11. New Order - Turn The Heater On (Peel Session) (Strange Fruit)

While it might have seemed a bit rum to follow Joy Division's track with New Order's on this album, it does, to be fair, involve a flip of cassette sides first (remember we're still a long way from the CD era at this point). What waited for you on side two was actually something of a New Order obscurity, being a cover of reggae maestro Keith Hudson's song which was unissued on any of their B-sides or albums, being a John Peel session exercise only.

So could New Order have followed in the footsteps of UB40 in another life? Not really, but this is an exceptionally eerie, wintery dub excursion which had its heart in exactly the right place. Recorded solely due to the fact that it was one of Ian Curtis' favourite songs, New Order turn it into a unique tribute of its own, and create something beautifully atmospheric and filmic. While Hudson's original burbles along in a lively and summery fashion, New Order leave it to sprawl on the bare floorboards of a Manchester bedsit in January. It's the best kind of cover version, in that it's a total reinterpretation. That it's also a touching gesture makes it a bit more special.

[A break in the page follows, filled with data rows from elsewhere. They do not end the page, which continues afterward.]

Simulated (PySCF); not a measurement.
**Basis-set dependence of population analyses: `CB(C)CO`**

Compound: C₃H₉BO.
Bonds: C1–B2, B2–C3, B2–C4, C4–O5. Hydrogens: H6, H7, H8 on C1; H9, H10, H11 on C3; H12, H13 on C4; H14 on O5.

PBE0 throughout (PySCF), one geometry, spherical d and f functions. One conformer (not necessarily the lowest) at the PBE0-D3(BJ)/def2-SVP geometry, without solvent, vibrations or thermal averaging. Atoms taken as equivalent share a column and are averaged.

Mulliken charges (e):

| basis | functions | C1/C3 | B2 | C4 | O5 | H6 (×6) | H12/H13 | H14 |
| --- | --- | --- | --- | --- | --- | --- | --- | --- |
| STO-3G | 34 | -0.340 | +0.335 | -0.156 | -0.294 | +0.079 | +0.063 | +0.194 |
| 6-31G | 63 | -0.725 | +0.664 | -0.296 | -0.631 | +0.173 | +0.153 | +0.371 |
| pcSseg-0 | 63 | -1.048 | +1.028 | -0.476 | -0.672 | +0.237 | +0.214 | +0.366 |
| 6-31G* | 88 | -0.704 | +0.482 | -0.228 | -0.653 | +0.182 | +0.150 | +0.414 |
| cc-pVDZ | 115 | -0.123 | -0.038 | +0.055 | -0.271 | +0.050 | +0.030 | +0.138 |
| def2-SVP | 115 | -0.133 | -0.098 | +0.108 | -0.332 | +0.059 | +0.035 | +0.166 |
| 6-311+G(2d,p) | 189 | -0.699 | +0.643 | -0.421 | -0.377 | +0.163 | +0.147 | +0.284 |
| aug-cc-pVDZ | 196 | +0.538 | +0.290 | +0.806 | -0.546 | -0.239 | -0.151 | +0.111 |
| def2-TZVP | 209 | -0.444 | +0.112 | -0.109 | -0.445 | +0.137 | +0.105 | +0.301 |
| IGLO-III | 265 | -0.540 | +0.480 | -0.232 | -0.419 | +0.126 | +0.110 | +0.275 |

12. Ghost Dance - The Grip Of Love (Karbon)

Enter Goth Rock into the fray. Goth was a funny old business back in the mid-eighties, receiving a very variable music press reception which appeared to operate along the following lines - Sounds viewed it more favourably than Melody Maker, who in turn viewed it much more favourably than the NME. So far as the NME seemed to be concerned, Goth was a deeply silly business only to be spat at, a game of Dungeons and Dragons for Bauhaus fans who were all old enough to know better. By the end of the eighties, of course, almost everyone had given up and began writing about Goth in mocking tones, if they wrote about it at all (many of the movement's biggest bands were utterly denied coverage by the turn of the decade).

Ghost Dance were much-feted among some sympathetic journalists and also within the movement itself, but ultimately never really broke through commercially. Unfortunate, as "The Grip of Love" certainly proved they had the pop chops to cross over under the right circumstances. It pounds along like a more leaden-footed version of mid-seventies Fleetwood Mac (has anyone actually investigated the influence mid-period Mac had on Goth Rock in the eighties? It seems more common than you'd suppose) but ultimately never drifts far from the chorus or central riff, clinging on to both like a small child terrified to break free of its mother's grip. The Grip of Love? Well, maybe. Perhaps that's the point they were trying to make.

This isn't the last we'll see of Ghost Dance on "Indie Top 20" (I told you, they were big news for awhile) and the next time we come to visit them, my opinions may actually surprise you, as they say on Upworthy. Or not, now I've let that huge plot spoiler out of the bag.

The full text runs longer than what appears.